Basic Usage
This section describes how to call the SCA interface in your program.
Overview
The procedure using the SCA interface consists of the following five steps.
Here is a simple example that adds adjacent elements of an one-dimensional array xin
, whose size is 10, and stores the result to xout
.
>>> import nlcpy
>>> xin = nlcpy.arange(10, dtype='f4')
>>> xout = nlcpy.zeros_like(xin)
>>> dxin, dxout = nlcpy.sca.create_descriptor((xin, xout)) # Creation of Stencil Descriptor
>>> desc_i = dxin[-1] + dxin[0] + dxin[1] # Definition of Stencil Description
>>> desc_o = dxout[0]
>>> kern = nlcpy.sca.create_kernel(desc_i, desc_o=desc_o) # Creation of Kernel
>>> res = kern.execute() # Execution of Kernel
>>> res
array([ 0., 3., 6., 9., 12., 15., 18., 21., 24., 0.], dtype=float32)
>>> nlcpy.sca.destroy_kernel(kern) # Destruction of Kernel
Creation of Stencil Descriptor
A stencil descriptor can be created from a nlcpy.ndarray
used in the stencil computation.
The stencil descriptor is a Python object that can represent a stencil shape and is associated with the nlcpy.ndarray
.
In [1]:
>>> xin = nlcpy.arange(10, dtype='f4')
>>> xout = nlcpy.zeros_like(xin)
>>> dxin, dxout = nlcpy.sca.create_descriptor((xin, xout))

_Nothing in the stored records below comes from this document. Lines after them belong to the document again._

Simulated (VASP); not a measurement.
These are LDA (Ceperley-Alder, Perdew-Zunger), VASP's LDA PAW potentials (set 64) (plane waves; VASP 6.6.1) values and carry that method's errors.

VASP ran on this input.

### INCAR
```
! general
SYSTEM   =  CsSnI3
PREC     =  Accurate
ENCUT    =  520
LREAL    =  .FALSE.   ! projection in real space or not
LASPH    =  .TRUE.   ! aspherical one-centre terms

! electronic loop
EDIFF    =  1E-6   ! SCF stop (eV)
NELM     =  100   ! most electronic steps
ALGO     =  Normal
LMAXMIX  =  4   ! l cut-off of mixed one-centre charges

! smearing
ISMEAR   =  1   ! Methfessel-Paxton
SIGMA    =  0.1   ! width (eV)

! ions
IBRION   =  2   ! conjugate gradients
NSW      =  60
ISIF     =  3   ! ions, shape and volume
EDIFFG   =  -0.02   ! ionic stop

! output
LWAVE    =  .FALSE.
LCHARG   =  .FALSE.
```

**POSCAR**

Returns one or more stencil descriptors. |
Definition of Stencil Description
Elements of stencil descriptor described above can concretely define a stencil description, which means “stencil shape”. The stencil description can be denoted by relative indices of the stencil descriptor. The following example defines that adds adjacent elements for each element of a one-dimensional array:
In [2]:
>>> desc_i = dxin[-1] + dxin[0] + dxin[1]
>>> desc_i
Out[2]:
stencil description
in_0[0, 0, 0, -1] +
in_0[0, 0, 0, 0] +
in_0[0, 0, 0, 1]
assigned arrays
in_0: shape=(10,), dtype=float32 array
computation size
nx = 8, ny = 1, nz = 1, nw = 1
For details of how to set coefficients for the input description, please see Applying Coefficient.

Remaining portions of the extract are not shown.